Hongliang Lu received her M.S. and Ph.D. degrees in microelectronics engineering from Xidian University in 2003 and 2007, respectively. Since 2010, she has been a professor in the School of Microelectronics at Xidian University. Her work involves modeling and experiments on SiC MESFETs and other devices.

Yuming Zhang received his M.S. and Ph.D. degrees in microelectronics engineering from Xidian University and Xi’an Jiaotong University in 1992 and 1998, respectively. From 1999 to 2000, he was with Rutgers University as a postdoctoral fellow. Since 2001, he has been a professor at the Microelectronics Institute, Xidian University. His research is in the design, modeling, fabrication and electrical characterization of SiC electronic devices for high temperature and high-power operation.

Yimen Zhang is a professor of the School of Microelectronics, Xidian University. He has been a visiting scholar and senior visiting scholar at Arizona State University, Tempe, and Yale University, respectively. His research interests are in the areas of wideband semiconductor devices, semiconductor devices modeling, TCAD for VLSI and quantum well devices.

Bo Liu received his B.E., M.S. and D.E. degrees in electronic engineering from the University of Kitakyushu, Japan in 2005, 2008 and 2012, respectively. Since 2012, he has been an associate professor at Henan University of Science and Technology. His research interests include VLSI layout design and process variation analysis for analog IC design for manufacturability.

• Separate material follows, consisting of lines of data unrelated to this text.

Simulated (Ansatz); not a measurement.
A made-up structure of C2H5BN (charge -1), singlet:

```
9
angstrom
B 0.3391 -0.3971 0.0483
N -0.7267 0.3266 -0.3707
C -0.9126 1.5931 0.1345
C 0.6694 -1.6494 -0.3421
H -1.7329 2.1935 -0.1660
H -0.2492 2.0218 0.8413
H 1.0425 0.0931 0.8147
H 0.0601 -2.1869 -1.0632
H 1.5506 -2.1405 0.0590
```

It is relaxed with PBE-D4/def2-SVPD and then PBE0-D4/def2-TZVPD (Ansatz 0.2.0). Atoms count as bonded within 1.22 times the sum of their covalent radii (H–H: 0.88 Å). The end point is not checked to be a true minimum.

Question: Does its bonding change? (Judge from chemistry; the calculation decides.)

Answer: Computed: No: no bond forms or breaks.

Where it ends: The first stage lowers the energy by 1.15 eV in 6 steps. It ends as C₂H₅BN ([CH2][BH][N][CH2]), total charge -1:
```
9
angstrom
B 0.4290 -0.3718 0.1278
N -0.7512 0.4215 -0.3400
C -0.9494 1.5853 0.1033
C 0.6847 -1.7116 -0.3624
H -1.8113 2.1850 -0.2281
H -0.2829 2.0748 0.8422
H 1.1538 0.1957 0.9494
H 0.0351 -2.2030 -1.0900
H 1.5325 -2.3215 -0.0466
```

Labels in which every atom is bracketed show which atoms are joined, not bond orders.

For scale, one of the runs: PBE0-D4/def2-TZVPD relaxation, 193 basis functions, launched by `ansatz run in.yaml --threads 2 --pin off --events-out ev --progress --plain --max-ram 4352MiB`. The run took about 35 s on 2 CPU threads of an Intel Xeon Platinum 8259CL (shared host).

Leiming Zhang received his M.S. degree at the University of Electronic Science and Technology of China in 2008. He is currently a lecturer at Henan University of Science and Technology. His research is focused on device modeling of CMOS and design of mixed signal integrated circuits.

Ligong Sun received his M.S. degree from Henan University of Science and Technology in 2006. He is currently an associate professor in Henan University. His research is focused on AI and robot, computer application technology and the design of mixed-signal integrated circuits.